ADVENTURE IN BOOKS: Coyote Waits by Tony Hillerman

This book was a gift from my mom who inspired our trip to Ship Rock, New Mexico. She's read every Toni Hillerman book out there. His first book published in the 70s, but Coyote Waits was written later on in the 90s. Some say it's his best work of all, but others argue he has better ones. After reading this spectacular murder mystery I aim to find out what his very best truly is.
I saw some irony in this book as the author painted such a clear picture and feeling of a particular landscape and it's people so well. It compared to a major factor in his plot to catch a mischievous painter of rocks -a vandal if you will. Finding this illusive criminal might lead the main character into knowing who shot and killed his partner. It might even go back to a story lost in time.
Tony Hillerman, the author, so effortlessly created in my mind an airy yet dusty space in the Southwest that someone who has never been could surely imagine. He painted the New Mexican landscape exactly as I saw it with jagged, volcanic peaks dramatizing a minimalistic background of muted sand, grasses and clear blue skies. All while entertaining you with a good "who done it?".

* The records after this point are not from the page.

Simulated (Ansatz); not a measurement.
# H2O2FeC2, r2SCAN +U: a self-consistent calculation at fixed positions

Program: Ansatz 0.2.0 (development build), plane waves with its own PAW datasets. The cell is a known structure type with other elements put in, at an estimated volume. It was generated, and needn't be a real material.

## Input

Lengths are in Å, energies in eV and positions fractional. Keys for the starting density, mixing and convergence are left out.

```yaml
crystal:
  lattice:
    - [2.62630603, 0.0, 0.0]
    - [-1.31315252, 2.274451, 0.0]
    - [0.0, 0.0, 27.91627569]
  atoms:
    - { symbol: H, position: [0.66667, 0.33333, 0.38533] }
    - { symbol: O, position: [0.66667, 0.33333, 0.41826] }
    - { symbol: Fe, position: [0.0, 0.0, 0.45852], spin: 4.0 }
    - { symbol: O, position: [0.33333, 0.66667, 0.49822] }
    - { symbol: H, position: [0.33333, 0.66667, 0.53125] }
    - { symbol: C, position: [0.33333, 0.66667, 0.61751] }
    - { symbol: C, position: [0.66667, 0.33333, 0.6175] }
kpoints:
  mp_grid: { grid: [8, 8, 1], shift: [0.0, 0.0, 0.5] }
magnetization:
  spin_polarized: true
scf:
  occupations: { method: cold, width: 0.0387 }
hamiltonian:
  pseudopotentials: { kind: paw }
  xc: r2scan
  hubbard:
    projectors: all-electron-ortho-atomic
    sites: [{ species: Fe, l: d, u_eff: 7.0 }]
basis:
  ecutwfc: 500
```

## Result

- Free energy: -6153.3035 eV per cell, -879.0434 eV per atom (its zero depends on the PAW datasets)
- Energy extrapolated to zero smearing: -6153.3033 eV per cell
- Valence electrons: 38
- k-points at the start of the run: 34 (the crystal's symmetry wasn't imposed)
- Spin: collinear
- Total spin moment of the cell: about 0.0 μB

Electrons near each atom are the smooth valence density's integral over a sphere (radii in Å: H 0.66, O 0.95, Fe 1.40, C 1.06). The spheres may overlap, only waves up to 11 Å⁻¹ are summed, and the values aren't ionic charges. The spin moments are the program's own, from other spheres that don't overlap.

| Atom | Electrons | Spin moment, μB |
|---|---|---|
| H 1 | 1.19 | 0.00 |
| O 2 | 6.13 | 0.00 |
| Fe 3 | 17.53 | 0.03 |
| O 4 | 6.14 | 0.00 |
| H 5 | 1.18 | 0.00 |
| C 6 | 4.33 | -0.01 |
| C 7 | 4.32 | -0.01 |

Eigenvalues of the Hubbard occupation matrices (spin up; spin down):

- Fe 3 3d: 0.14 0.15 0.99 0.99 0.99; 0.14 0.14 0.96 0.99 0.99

Though the story was of a murder to be solved by the tribal police out in the Navajo Nation, I found it to be more a story of a people and their mixed cultural beliefs and ways of life. As you get to the scene of an elder tribe member rocking in his wooden chair acting as an informant to the tribal police you might find yourself as well sitting in the corner hearing the gossip while smelling the burnt, day old coffee. It's a story one might consider to be a light read turned more complex once you've stewed upon all its facets. Like the clearest quartz crystal when held to the sun you will then be able to see all of its inclusions.